Another development is on the horizon for Churchill, the second to be unveiled this month.
Churchill Northeast is in the preapplication stage with the Gallatin County Planning Board, Planer Chris Scott said. Preapplication provides county planners and the community to view development proposals and offer comments.
“It is a sort of sketch plan and outline,” Scott said. “They are going to be changing what they propose based on comments made by us and the public. It’s up in the air as what they are going to do as to the final number of lots, open space and other issues.”
At the moment, the 124-unit residential development will feature 117 single-family houses and seven multi-family dwellings on 64 acres , Scott said. The subdivision is slated to be located due east of the existing Churchill North neighborhood.
The planning board received the preapplication in January, and has met with the developer’s engineer, C & H Engineering, to address early concerns, Scott said. Topics raised during the meetings were irrigation ditch issues, a lack of proposed sidewalks or trails, traffic and the impact on Amsterdam School.
The Valley and Lowline canals run through the property and concerns have been voiced about liability issues surrounding the ditches, engineer Brian Rippey of C & H said. Several proposals are being examined to mitigate the worries, from piping a section of one ditch to physically moving a portion of another.
“We will probably move the (Valley) canal slightly so it doesn’t go through a proposed park and open space area,” he said. “Part of the Lowline that goes through the property (may be piped) so we don’t have open water issues.”
The planning board also suggested the development should provide input on traffic mitigation and the effects on the school, Scott said.

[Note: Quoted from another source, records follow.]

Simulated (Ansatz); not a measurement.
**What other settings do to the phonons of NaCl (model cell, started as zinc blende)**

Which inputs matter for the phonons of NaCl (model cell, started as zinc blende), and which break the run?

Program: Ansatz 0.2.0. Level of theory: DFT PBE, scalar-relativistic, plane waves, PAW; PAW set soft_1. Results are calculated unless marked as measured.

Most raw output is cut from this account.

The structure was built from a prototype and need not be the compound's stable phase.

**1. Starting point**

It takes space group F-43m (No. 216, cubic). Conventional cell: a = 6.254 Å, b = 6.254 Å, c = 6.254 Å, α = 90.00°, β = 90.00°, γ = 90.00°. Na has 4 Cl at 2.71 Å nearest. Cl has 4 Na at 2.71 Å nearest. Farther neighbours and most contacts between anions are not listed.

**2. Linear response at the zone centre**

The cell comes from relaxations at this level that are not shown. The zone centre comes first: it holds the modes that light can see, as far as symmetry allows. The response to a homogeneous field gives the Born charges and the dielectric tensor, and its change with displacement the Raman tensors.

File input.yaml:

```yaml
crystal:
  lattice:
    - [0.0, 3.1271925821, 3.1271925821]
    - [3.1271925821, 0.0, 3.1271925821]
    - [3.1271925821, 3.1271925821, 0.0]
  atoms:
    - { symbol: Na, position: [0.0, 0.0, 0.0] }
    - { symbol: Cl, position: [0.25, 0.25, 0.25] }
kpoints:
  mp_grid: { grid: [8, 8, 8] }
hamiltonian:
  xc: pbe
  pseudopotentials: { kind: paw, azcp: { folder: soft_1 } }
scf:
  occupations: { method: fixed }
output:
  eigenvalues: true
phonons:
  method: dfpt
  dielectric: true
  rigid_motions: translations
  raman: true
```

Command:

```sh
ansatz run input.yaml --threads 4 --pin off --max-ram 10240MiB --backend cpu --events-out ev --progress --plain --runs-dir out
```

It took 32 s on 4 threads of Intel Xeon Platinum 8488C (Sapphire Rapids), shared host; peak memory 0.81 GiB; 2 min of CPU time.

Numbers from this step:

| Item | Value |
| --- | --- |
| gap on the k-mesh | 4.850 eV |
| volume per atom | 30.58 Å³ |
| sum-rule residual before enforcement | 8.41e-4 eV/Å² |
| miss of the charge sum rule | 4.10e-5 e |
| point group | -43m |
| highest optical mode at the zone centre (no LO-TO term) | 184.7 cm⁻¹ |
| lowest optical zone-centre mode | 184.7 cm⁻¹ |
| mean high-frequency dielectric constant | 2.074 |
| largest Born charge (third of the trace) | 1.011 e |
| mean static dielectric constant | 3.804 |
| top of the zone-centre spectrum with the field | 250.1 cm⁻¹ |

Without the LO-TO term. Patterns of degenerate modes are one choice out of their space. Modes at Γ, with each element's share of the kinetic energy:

“Right now, Amsterdam school is bursting at the seams,” he said. “We suggested they do something to help the school out.”
The proposed development has approached the school, Rippey said. The Developer may contribute money to the district to alleviate the possible growth.
“We understand the need for that,” Rippey said.
Developers plan to hold a public forum to gather residents’ suggestions and concerns, Rippey said. The group is sending out a mailing list and plans to have the event before or during the first week of April.
“We want to take a proactive stance and engage the community,” he said. “We plan on holding workshops to make sure we get better input.”